How far this goes and what really matters
Saturday, March 26, 2011 at 10:41AM
Thomas P.M. Barnett in Citation Post, Middle East

Obama remains smart not to commit too many resource or the appellation "America's war" to Libya, given everything else he has in play right now.

Easy thing to do to prioritize thinking:  Ask yourself what history will judge him on in 20 years.  

Now allowing globalization to head into a massive second dip is #1, hence not all Shiia aspirants to democracy are equal - right now. There he can push the Saudis to push the rest, but there isn't much else he can do.  Qatar and Bahrain, with their military installations, fall inside this notion.  The Carter Doctrine still makes sense, even if the only threat is Iran.

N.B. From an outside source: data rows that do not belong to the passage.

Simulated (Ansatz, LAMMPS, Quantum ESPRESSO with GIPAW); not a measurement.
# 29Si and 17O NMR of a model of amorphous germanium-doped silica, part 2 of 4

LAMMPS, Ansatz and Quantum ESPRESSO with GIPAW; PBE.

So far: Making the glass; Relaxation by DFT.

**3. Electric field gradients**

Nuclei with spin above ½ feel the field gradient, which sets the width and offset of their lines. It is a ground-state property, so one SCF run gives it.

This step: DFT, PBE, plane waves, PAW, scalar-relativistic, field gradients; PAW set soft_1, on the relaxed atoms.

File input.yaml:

Egypt's evolution will come second, given its importance to the Sunni Arab world.  There he gets more than a passing grade - H.W. Bush-style - for not screwing it up.

Third comes managing Iran's achievement of nukes, which I describe in that manner because I think it is inevitable, given their needs and desires and our stand-off with them.  I see none of that changing any time soon, but we can hope.

Fourth would be to get Syria to fall next, because that would represent major rollback on Iran's influence, would lighten our load in Lebanon, and - by extension - would chill Israel considerably.  Plus, once Syria really in trouble/falls, then the whole contagion feels that much closer to resumption in Iran itself.

Unfortunately, Libya ranks about fifth - above Tunisia but nothing else on the list.  So our two carriers stay in the Arabian Sea and we do the Leviathan-lite in Libya.

And those are more than defensible choices.

So, again, for a prez given to reading histories of his predecessors, Obama offers us a Balkans-like role for US in Libya, and plays it very Baker-Bush on the 2.0/Facebooks.

Napoleon Bonaparte once said, "Never interrupt your enemy when he is making a mistake."  Plenty of enemies out there making plenty of mistakes and suffering serious losses.